Date
19 October 2017

SOHO scales back its landlord ambitions in Shanghai

SOHO China (00410.HK) chairman Pan Shiyi {潘石屹} has confirmed reports the commercial property developer plans to dispose of three projects in Shanghai. Speaking through his microblog earlier this week, Pan called for calmness among investors, saying it’s nothing but another normal trading activity for his company, as he refuted speculation that he had turned bearish on China’s property market.

His explanation is hardly convincing, however. The projects he plans to sell are all in prime locations with tube links. They should have been completed or at least nearly completed as SOHO acquired the sites in early 2011. But up to now the sites remain a wasteland or just in the early stage of construction.

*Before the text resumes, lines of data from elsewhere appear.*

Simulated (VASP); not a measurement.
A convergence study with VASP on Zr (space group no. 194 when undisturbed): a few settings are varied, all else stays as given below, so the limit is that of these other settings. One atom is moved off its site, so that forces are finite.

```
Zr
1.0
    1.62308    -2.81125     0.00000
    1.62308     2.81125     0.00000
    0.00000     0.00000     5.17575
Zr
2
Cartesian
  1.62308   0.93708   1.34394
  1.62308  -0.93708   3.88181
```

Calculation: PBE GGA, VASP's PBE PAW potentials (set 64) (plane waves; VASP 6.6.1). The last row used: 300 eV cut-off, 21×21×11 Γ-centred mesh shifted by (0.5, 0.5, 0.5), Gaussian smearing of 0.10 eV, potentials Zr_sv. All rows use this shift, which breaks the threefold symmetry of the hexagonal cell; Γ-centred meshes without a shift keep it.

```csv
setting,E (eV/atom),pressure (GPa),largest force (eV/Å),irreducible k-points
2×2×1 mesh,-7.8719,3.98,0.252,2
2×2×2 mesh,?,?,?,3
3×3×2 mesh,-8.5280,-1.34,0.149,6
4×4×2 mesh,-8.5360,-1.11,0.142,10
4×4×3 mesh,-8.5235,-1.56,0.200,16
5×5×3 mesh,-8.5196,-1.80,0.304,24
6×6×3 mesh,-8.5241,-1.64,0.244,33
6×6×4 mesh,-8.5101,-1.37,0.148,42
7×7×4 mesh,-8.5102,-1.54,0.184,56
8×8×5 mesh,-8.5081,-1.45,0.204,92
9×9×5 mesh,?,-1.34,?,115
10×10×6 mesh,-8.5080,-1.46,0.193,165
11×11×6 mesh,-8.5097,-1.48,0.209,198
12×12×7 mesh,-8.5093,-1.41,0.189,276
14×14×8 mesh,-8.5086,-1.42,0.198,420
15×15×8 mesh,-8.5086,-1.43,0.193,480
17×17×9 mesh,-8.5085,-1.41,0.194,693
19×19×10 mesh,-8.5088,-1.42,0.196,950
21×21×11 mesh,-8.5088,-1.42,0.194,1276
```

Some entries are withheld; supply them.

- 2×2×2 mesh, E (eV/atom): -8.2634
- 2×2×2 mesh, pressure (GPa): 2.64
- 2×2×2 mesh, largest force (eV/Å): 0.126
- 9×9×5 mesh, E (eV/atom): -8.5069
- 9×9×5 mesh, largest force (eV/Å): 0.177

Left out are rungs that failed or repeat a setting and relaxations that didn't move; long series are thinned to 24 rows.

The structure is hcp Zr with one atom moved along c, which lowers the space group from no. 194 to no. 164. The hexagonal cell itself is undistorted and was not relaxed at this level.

It stands to reason that tight funding could be the real reason behind the divestment. At the end of June, SOHO had about 10 billion yuan (US$1.64 billion) cash on hand after deducting loan repayments due in one year. That is still far from enough for the company to simultaneously undertake nine projects in the city, International Finance News reported. 

It would be wise to part with some of the projects to ease the mounting financial pressure. Still, the move marks a major setback for SOHO as the largest landlord on the Bund.

In August last year, the Beijing-based company announced a shift in its business model from “build to sell” to “build to hold”, noting that it wanted to seize the long-term value of its prime properties.

Such a strategy for expensive commercial properties requires lots of funding. Pan has insisted that SOHO’s free cash flow would be sufficient to prop up the transformation.

But his decision to put up several projects for sale suggests he may have underestimated the financing burden. It could also imply a downward adjustment of his bullish outlook on Shanghai’s rental trend and therefore on the future cash inflow from his projects.